Many of the organizations and entities that are located off Maroon and Castle creeks have done their own traffic studies, but one unified one is necessary, according to Jack Danneberg, the city’s project manager in the engineering department.

“There is insufficient data counts at the roundabout because these past projects focused only on information pertaining to their site,” he wrote to council in a memo. “Obtaining holistic data on traffic congesting in the roundabout will lead to better decisions for any modifications that can be made during the 2022 concrete replacement project.”

If approved by council, the consultants would compile other entities’ existing data and coordinate with them. Then, they would present minor modifications that are aimed at making bigger impacts in traffic flow as stopgaps prior to CDOT’s changes.

Aragon noted that no major modifications would be planned that require infrastructure or changes to the alignment of Highway 82.

City Council members last month discussed their concerns and desire to fix traffic congestion on roads that feed into the roundabout. They said at the time they plan on having a larger conversation with potential fixes in early 2020.

The consultant study was at the request of a previous council to find ways to ease school and skier traffic congestion in the late afternoon on Maroon Creek Road.

It was presented to the current council as a check-in, since the request for proposals went out this summer and Kimley-Horn was one of two firms that bid.

Aragon said prior to council’s work session that motorists have noticed striping changes in the roundabout that were made by CDOT last week in an effort to improve traffic flow.

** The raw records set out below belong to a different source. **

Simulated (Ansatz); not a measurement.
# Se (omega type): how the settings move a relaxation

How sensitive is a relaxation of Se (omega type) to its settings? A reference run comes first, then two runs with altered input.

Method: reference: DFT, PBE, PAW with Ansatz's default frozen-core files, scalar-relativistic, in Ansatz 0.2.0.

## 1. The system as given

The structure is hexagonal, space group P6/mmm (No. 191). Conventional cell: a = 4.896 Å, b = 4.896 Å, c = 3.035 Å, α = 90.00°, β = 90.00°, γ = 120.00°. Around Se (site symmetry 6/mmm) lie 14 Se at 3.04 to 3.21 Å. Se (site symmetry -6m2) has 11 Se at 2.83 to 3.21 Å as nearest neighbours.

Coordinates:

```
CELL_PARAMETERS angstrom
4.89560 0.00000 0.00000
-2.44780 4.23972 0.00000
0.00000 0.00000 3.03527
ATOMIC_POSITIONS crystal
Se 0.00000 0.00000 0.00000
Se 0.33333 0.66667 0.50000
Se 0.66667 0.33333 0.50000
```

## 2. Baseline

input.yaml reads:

A solid yellow line now delineates two lanes, with dotted lines painted coming off it to signal motorists to move into the outside lane if they are planning to exit onto Maroon Creek or Castle Creek roads.

Aragon said drivers are hesitant to move into the outside lane for fear that those entering from the west will cut them off or hit them so they stay in the inside lane until it is time to exit.

“You kind of play this chicken game,” she said of motorists’ patterns. “CDOT believes that will improve traffic and thinks it’s safer that way.”